PROSPECTUS
$50,000,000
Common Stock, Preferred Stock,
Debt Securities, Warrants, Subscription Rights and Units
From time to time, we or selling security holders may offer our common stock or preferred stock, debt securities, warrants to purchase our
common stock, preferred stock or debt securities, subscription rights to purchase our common stock, preferred stock or debt securities and/or units consisting of some or all of these securities, in any combination, together or separately, in one or
more offerings, in amounts, at prices and on the terms that we will determine at the time of the offering and which will be set forth in a prospectus supplement and any related free writing prospectus. The applicable prospectus supplement and any
related free writing prospectus may also add, update or change information contained in this prospectus. The total amount of these securities will have an initial aggregate offering price of up to $50,000,000.
The aggregate market value of our outstanding common stock held by non-affiliates was approximately
$39.8 million, which was calculated based on 5,547,427 shares of outstanding common stock held by non-affiliates as of March 12, 2019, and a price per share of $7.18, the closing price of our common
stock on January 17, 2019. Pursuant to General Instruction I.B.6 of Form S-3, in no event will we sell securities pursuant to this registration statement with a value more than one-third of the aggregate market value of our common stock held by non-affiliates in any 12-month period, so long as the aggregate
market value of our common stock held by non-affiliates is less than $75.0 million. In the event that subsequent to the effective date of this registration statement, the aggregate market value of our
outstanding common stock held by non-affiliates equals or exceeds $75.0 million, then the one-third limitation on sales shall not apply to additional sales made
pursuant to this registration statement. We have not sold any securities pursuant to General Instruction I.B.6 of Form S-3 during the 12 calendar months prior to, and including, the date of this registration
statement.
You should read this prospectus, the information incorporated, or deemed to be incorporated, by reference in this prospectus,
and any applicable prospectus supplement and related free writing prospectus carefully before you invest.
Our common stock is listed on
The Nasdaq Global Market under the symbol MRIN. The last reported sale price of our common stock on The Nasdaq Global Market on March 13, 2019 was $4.15 per share. None of the other securities we may offer are currently traded on
any securities exchange. The applicable prospectus supplement and any related free writing prospectus will contain information, where applicable, as to any other listing on The Nasdaq Global Market or any securities market or exchange of the
securities covered by the applicable prospectus supplement and any related free writing prospectus.

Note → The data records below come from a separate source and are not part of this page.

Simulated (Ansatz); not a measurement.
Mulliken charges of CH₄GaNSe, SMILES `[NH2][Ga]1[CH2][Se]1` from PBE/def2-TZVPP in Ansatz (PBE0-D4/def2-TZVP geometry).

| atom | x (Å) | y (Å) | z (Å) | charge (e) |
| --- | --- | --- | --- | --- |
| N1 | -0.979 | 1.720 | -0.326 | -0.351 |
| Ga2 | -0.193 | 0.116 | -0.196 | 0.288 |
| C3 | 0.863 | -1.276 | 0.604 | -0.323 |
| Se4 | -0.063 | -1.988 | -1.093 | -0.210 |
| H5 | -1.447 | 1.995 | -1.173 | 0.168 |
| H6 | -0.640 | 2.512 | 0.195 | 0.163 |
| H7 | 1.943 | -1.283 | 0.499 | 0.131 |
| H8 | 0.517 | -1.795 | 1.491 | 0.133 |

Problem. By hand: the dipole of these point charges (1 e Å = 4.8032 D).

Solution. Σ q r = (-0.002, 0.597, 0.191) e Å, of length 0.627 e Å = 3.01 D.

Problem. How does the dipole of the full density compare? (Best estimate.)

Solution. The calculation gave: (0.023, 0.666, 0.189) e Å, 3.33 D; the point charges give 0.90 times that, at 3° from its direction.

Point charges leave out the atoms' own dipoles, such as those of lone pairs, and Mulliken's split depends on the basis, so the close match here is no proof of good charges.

Investing in our securities
involves a high degree of risk. You should review carefully the risks and uncertainties described under the heading Risk Factors beginning on page 5 of this prospectus and in the applicable prospectus
supplement and any related free writing prospectus, and under similar headings in the documents incorporated by reference into this prospectus.
The securities may be sold by us or selling security holders to or through underwriters or dealers, directly to purchasers or through agents
designated from time to time. For additional information on the methods of sale, you should refer to the discussion under the heading Plan of Distribution in this prospectus. If any underwriters, dealers or agents are involved in the
sale of any securities with respect to which this prospectus is being delivered, the names of such underwriters or agents and any applicable fees, discounts or commissions, details regarding over-allotment options, if any, and the net proceeds to us
will be set forth in a prospectus supplement. The price to the public of such securities and the net proceeds we expect to receive from such sale will also be set forth in a prospectus supplement.
Neither the Securities and Exchange Commission nor any state securities commission has approved or disapproved of these securities or
determined if this prospectus is truthful or complete. Any representation to the contrary is a criminal offense.
The date of
this prospectus is May 10, 2019.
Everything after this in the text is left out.